EDMONTON, AB – To Captain Connor McDavid, the excitement of the new NHL campaign is built on the hopes of improving on last season’s success.
While making it to the Western Conference Final can be seen as a major step forward for the Edmonton Oilers despite a four-game sweep at the hands of the eventual Stanley Cup-champion Colorado Avalanche, it will all be for naught if the club isn’t able to return to the heights of their best post-season result since 2006.
Nothing comes easy in a league as talented as this one, and this group has first-hand experience of the difficulties maintaining success year over year if you go back four seasons.
“There are lots of expectations this year, both outside and in the locker room,” McDavid said following Monday’s captain skate. “Obviously last year was a step forward, but we have to come in here and start all over again building on what we accomplished last year.
“Nothing’s for free in this league, we certainly know that, so I’m just excited to get things going.”
The Oilers captain is back in Edmonton well in advance of Training Camp along with nearly every other member of the Blue & Orange to participate in informal skates and build some early team cohesion prior to the official start to Camp later next week.
The benefits of getting to work early on the new season can pay dividends in the first few weeks with a strong start. The Oilers went 9-1-0 in their opening 10 games last year, providing plenty of early momentum but also serving as a buffer for a hard 15-game stretch where the club went 2-11-2 in December and January.

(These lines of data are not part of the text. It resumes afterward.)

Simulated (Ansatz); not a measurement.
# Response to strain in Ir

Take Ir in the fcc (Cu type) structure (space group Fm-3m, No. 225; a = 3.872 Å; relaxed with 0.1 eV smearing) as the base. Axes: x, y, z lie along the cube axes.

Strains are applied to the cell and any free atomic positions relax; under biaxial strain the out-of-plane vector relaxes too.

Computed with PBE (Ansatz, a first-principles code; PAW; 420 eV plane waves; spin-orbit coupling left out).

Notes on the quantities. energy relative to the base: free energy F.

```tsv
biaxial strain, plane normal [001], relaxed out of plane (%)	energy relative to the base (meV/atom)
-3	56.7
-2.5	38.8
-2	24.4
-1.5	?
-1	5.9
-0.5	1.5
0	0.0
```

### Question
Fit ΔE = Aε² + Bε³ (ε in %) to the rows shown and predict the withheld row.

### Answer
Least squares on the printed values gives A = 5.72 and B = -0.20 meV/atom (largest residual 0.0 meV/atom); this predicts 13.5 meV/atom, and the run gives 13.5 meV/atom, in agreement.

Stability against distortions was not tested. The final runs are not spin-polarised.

“It’s great to see everybody and having just a little bit of time before the season just to be out there with the guys,” McDavid said. “You saw today – a long scrimmage just getting everyone up and going.
“Camp is quick this year, so having everybody up right away is important. Starts are always important, we talk about it every year, so we really emphasize the start of the season. You see that commitment just with guys showing up.”
Video: RAW | Connor McDavid 09.12.22
With plenty of the rookies also participating in informal skates prior to the start of Rookie Camp and the Young Stars Classic on Wednesday in Penticton, McDavid spoke to the importance of bringing the younger players into the fold early and building relationships early in hopes they can have an impact in years to come, or even, this upcoming season.
“I think just trying to build a connection with everybody,” McDavid said. “You never know who’s going to be the guy, right? It could be a mid-season call-up from the American Hockey League, and I think guys that go down need to know that their chance could be at any moment and that they need to come up and fill a role and do their job up here.
“It takes everybody. It takes a whole organization and it’s good to get everyone under one roof for a little bit here.”
The Oilers core that missed the playoffs the season after experiencing the highs of ’16-17 — including McDavid, Leon Draisaitl, Ryan Nugent-Hopkins and Darnell Nurse – know all too well that complacency stifle Edmonton’s progress towards winning a Stanley Cup.
“We really only won one more game than we did in 2017,” McDavid said. “Obviously it feels like we were closer last year than the previous year, but it’s just one win. We still have a long way to go, we know that, and it takes everybody and it takes all-season long.”
The core group has a lot more experience under their belt than they did four seasons ago, along with plenty of new and valuable contributors on and off the ice added to the group in the likes of Zach Hyman, Evander Kane, newly-acquired netminder Jack Campbell and more.
The expectation in the Oilers locker room of competing and winning for a Stanley Cup is becoming more and more of a foundational belief, and that’s being championed by the core players who’ve had their fair shares of success and failure in Edmonton together.
“I think it’s turning more into a culture,” McDavid said.
“It’s the same core guys each and every year that are setting the tempo, setting the pace, and kind of leading the way. I think that’s probably the biggest difference.”